What's the deal with present perfect? My teacher in high school never explained it.

Present perfect connects past action to present relevance. I have lived here for five years means I started living here in the past and I still live here now; the action connects to the present. I lived there for five years means I lived there in the past and I no longer do; the action is fully completed. Most non-English first languages distribute this semantic load differently (Spanish often uses preterite where English requires present perfect; German uses Perfekt for almost any past action regardless of present relevance; many Asian languages don't grammaticalize the distinction at all), which is why it's the most error-prone tense for adult learners. It takes deliberate practice.

Why are English articles so hard, and will I ever stop getting them wrong?

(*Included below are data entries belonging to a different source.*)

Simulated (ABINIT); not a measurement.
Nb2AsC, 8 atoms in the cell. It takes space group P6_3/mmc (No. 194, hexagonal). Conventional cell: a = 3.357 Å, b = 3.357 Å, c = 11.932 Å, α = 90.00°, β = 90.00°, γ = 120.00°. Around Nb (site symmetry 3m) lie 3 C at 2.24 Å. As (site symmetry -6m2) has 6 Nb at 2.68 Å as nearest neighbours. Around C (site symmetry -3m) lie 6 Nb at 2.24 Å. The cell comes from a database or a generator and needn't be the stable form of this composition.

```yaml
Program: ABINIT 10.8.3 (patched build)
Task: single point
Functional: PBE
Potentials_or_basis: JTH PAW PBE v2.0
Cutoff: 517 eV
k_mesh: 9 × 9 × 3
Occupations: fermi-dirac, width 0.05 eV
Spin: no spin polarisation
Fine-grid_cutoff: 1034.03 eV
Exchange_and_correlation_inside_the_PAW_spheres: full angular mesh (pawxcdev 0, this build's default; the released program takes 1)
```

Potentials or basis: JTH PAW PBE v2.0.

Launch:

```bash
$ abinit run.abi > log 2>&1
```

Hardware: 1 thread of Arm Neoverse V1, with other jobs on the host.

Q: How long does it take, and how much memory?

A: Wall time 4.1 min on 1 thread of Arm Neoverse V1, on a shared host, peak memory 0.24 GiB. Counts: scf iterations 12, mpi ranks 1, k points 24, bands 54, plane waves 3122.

Hard because the rules have exceptions and the exceptions outnumber the rules. The basic frame (a/an for one of many, the for specific, no article for general) covers maybe 60% of cases. The remaining 40% lives in conventional usage that resists rule-based memorization: go to bed but go to the doctor, play piano but play the guitar, by car but in the car, at school but at the school (different meanings each). The good news is that high-volume exposure to native input over months gradually builds an article instinct. The faster news is that tutored drilling can accelerate the same process. You will probably never stop getting them wrong completely, but you can get to a rate where the residual errors don't drop your test score or distract your reader.

Do I need grammar tutoring if I'm prepping for IELTS or TOEFL?

Often yes, especially if your target band on Writing is 7+ in IELTS or 25+ on the TOEFL Writing section. Both rubrics score Grammatical Range and Accuracy explicitly, and candidates who plateau at 6.5 Writing or TOEFL 22 are almost always being held back by the same recurring grammar gaps. Drilling those gaps under timed conditions, with rewrites graded against the rubric, is one of the highest-leverage forms of test prep. Our IELTS and TOEFL specialty pages cover the test-strategy work; grammar tutoring is the underlying structural fix.

I'm a native English speaker who wants to write better. Is grammar tutoring useful for me?

Yes, and we work with a steady stream of native-English writers, lawyers, graduate students, and professionals on this exact goal. Native fluency is not the same as conscious command. Most native speakers can produce grammatically correct sentences without being able to name the rule, which works fine for speech but limits writing precision. Sessions for native speakers cover the same structures as ESL grammar work (tense, agreement, gerund-infinitive, relative clauses, conditional) but at a higher starting level and with more weight on stylistic register, punctuation conventions, and the editing eye.

Can grammar lessons help me prep for the CELTA or TESOL teaching credential?

Yes. Several of our grammar tutors hold CELTA or DELTA themselves and have prepped teachers in training for the grammar-knowledge component of the credential. The skill set is different from speaking grammar correctly: teaching grammar requires being able to name the rule, sequence it appropriately for adult learners, anticipate common errors by first-language background, and demonstrate the structure with clean examples. Sessions for credential candidates cover the meta-language (form, meaning, use, common learner errors) alongside the structures themselves.

Are your grammar tutors specialists or generalists?

Specialists. The Strommen English grammar roster filters for tutors with formal CELTA or DELTA credentials, prior ESL classroom experience, and several years of working with adult learners on rubric-aware grammar production. A few are academic writers or editors who specialize in writing-rubric coaching for graduate students or professional writers. Each tutor's bio specifies which CEFR levels they work with most and which grammar areas they specialize in (tense system, articles, conditional, gerund-infinitive, punctuation, etc.). We match you in the trial.